Honey and Sweetener: Coexisting No Longer

Jun 3, 2014 | China, Food, Food Safety Modernization Act, Imports, Law & Regulatory

honey

Last month, FDA issued a new Draft Guidance, requiring the labels of honey products to declare sweeteners in the statement of identity. This sounds ridiculous. Consumers have accepted that honey marketers routinely mix honey and sweeteners – for example, sugar or corn syrup – and we still call the final product “honey”. Under FDA’s new guidance, however, the correct statement of identity will be “Blend of honey and sugar” if the final product has more honey than sugar, and “Blend of sugar and honey” if otherwise. And FDA is not making new laws, just reinforcing existing laws!

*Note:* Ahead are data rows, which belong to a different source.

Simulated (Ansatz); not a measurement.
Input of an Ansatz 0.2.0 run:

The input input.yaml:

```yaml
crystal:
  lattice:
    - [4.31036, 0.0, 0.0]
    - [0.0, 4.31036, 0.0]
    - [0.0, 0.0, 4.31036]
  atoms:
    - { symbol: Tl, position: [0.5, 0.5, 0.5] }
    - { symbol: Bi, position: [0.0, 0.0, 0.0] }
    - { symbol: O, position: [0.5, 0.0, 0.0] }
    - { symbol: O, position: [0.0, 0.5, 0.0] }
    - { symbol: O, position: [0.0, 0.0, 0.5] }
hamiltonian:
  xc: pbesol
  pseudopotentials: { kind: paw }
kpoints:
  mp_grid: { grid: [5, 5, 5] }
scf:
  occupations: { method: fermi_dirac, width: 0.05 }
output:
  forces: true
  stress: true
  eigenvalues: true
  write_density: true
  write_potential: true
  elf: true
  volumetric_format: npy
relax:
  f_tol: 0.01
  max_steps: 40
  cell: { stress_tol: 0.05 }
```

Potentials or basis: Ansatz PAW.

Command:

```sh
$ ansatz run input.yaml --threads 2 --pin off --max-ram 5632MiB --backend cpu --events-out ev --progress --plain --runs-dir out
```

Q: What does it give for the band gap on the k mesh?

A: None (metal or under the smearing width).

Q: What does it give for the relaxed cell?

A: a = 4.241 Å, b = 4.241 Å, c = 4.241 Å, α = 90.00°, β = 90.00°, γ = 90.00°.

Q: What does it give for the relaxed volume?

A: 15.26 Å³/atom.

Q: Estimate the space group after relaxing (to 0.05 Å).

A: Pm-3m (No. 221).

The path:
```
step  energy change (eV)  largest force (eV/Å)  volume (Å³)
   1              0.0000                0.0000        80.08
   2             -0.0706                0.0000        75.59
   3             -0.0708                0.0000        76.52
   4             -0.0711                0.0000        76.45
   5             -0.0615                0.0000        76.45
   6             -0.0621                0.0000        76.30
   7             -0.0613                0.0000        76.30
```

After the first ridiculous look, the guidance does fit under FDA’s regulatory authority. FDA requires that a food declare its common or usual name and specifies that honey is food for bees which does not include any added sweetener. Therefore, failing to declare added sugar does currently make the food misbranded. Additionally, adding a sweetener reduces the value of the final product, and renders it adulterated.

FDA’s underlying motive in publishing the Draft Guidance is to alleviate the pressure from the American Beekeeping Federation and other honey-related associations, who submitted a citizen petition to FDA requesting a U.S. standard of identity for honey in 2006. Although FDA is merely analyzing under its current regulatory regime, the clear language of the Draft Guidance does suggest that FDA now has a new specific and easy enforcement tool – honey identity labeling.

What does the Guidance mean for enforcement? The Draft Guidance applies to both imported and domestic honey products. However, we anticipate that FDA will use its enforcement powers more in the imported honey market. FDA has been utilizing Import Alert 36-01 to address the adulteration of imported honey. FDA can add the wording from this Draft Guidance in screening all the future entries. For domestic honey products, it is harder for FDA to enforce this guidance – unless FDA goes into grocery store and checks the labels one by one!